Leading up to this candidacy proposal, preliminary research activities have been conducted in the formal algebraic background of binary addition methods and construction of some test circuitry to demonstrate the feasible speeds of these methods. However this does not yet comprise a manufacturable adder or a well-founded claim to such an adder's speed.
An no-cost oportunity for fabrication of a partial pseudo-carry look-ahead carry tree test structure for 32-bit operands arose early in this research, and such a test structure was designed. This circuit generates the highest order pseudo-carry for 32-bit operands and feeds that back as an input, creating the ring oscillator as shown in Figure 5-1. This circuit is intended as a proof of speed of the pseudo-carry circuit. The measured results will be compared to back-annotated circuit simulation to examine the accuracy of the modeling and identify potential problem area that may affect future designs. The dependence of the delay of the various signal paths on the variables of supply voltage and temperature must be measured, and the resulting data analyzed to provide justifiable claims as to the performance of these circuits.

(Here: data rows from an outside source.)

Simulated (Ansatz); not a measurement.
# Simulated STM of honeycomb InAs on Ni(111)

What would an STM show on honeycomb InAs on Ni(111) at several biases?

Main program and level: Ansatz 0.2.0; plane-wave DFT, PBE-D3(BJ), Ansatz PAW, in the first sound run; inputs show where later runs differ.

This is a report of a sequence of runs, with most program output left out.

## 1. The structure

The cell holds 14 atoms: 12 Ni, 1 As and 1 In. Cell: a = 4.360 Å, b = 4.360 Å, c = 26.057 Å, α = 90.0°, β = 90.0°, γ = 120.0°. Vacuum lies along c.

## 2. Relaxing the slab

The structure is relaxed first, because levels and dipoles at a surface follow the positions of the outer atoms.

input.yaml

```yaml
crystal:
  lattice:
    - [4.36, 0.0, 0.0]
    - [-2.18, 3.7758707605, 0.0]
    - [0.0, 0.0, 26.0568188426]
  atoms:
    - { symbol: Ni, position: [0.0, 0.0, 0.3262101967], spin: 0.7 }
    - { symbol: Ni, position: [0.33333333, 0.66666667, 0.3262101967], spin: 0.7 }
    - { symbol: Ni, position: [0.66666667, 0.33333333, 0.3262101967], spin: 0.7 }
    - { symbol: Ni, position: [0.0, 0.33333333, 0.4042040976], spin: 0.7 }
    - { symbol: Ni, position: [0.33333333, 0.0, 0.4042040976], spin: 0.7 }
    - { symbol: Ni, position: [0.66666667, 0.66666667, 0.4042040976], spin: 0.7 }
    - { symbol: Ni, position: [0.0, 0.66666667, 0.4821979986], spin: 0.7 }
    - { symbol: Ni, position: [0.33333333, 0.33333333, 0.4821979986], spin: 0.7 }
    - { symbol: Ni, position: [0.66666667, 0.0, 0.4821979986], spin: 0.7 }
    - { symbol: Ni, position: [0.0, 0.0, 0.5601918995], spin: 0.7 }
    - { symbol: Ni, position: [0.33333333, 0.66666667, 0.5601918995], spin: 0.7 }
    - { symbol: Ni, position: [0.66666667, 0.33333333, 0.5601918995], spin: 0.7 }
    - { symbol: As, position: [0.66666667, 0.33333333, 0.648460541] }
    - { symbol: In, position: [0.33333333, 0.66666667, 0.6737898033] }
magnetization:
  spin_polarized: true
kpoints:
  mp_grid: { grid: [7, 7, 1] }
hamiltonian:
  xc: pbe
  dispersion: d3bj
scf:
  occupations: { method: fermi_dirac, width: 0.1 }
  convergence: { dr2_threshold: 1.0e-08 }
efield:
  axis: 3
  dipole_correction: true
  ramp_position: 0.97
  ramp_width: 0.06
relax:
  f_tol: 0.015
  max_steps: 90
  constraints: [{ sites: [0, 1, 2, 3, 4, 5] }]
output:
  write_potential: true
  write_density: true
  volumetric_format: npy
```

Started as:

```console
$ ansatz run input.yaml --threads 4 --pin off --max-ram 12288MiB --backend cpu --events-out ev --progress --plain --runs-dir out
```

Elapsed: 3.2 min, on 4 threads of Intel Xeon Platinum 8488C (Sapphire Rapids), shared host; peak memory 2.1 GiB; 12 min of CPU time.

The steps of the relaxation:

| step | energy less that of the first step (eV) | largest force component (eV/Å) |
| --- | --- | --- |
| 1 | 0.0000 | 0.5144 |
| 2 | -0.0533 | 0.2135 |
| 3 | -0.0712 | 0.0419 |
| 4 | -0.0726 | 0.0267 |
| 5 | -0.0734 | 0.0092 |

There are two carry-tree test structures, each of which consists a carry-tree with a static 1 applied to the A operand and a static 0 applied to the B operand. The carry tree is made to oscillate by inverting the carry out and then applying that signal to one of the operand bits. Each test structure introduces the feedback signal into a small set of different points in the carry-tree which are selectable. This allows multiple paths through the tree to be exercised.
The test structure is based around the carry tree that generates the 32nd carry extracted from a complete set of distribution trees for 32-bit addition. It contains 5-gate deep signal paths, comprising of 3 mixed-logic look-ahead gates,1 single-ended input gate, and 1 differential gate. This corresponds to the paths that would exists in the carry distirbution of the full adder. The unloaded simulation results in Figure 5-2 show the expected performance of the test structure.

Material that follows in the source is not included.